Water is one of the primary needs for life, so a water crisis raises major cause for concern. Water shortage can and have occurred in many places throughout history, and one of the most recent examples is the dry spell that has been burdening California for more than three years now, with no end still in sight. This is not the worst drought experienced by the state, as experts say that the area has gone through dry spells that lasted 10 to 20 years in the past. However, that doesn’t make the current situation any less worrisome.
The Office of Governor Edmund G. Brown, Jr. reports about the measures the state is taking to help combat the water shortage, including putting up more legislations against water wastage. Governor Brown has also been discussing with experts about water conservation efforts.
Sources of Drinking Water
Conservation is not the only angle Californians are looking at to solve the water problem. Experts are also looking into various means of increasing the water supply. One of the solutions that shows promise is using reverse osmosis (RO). RO has been in use for desalinating seawater. It works by applying pressure on untreated water, pushing it through a fine membrane that allows water molecules to pass but not larger particles.

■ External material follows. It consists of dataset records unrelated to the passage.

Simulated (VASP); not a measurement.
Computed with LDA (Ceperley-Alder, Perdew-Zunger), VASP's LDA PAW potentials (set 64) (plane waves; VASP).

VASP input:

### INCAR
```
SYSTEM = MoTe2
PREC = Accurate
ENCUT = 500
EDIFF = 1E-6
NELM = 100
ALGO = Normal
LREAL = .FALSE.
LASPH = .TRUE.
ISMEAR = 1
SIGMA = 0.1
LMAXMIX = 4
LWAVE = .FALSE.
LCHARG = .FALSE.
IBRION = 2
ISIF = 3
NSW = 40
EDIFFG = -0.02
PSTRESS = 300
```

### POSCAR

CBS reports how recycling sewage water can be the norm as the state goes through the drought. The process involves putting waste water through a usual sewage treatment plant. The water then goes through a reverse osmosis system for treatment the second time. Any chemicals that escape both systems are broken down by another system that makes use of hydrogen peroxide and ultraviolet light. According to the report, this method has already been in use in Southern California.
The resulting water from these processes is safe to drink. In fact, it reportedly tastes even better than the normal supply in Southern California, which was known to have a funny taste because of its dissolved salt content. Water that has gone through the three-system process described above contains significantly lower salt levels.
Reverse Osmosis Systems
Large industrial plants employing reverse osmosis already exist, with several more already in the works. However, the system is also available for use in homes, as well as in commercial establishments. Water treatment manufacturers, like AXEON Water Technologies, provide systems designed for use in residential, light commercial, and commercial purposes, in addition to industrial-level systems.
(GOVERNOR BROWN TO HELP CITIES BOLSTER WATER WASTE ENFORCEMENT, STREAMLINE ENVIRONMENTAL REVIEW OF WATER PROJECTS, Office of Governor, Apr. 28, 2015)
(Recycling Sewage Water Into Drinking Water May Become New Normal Amid California Drought, Apr. 9, 2015)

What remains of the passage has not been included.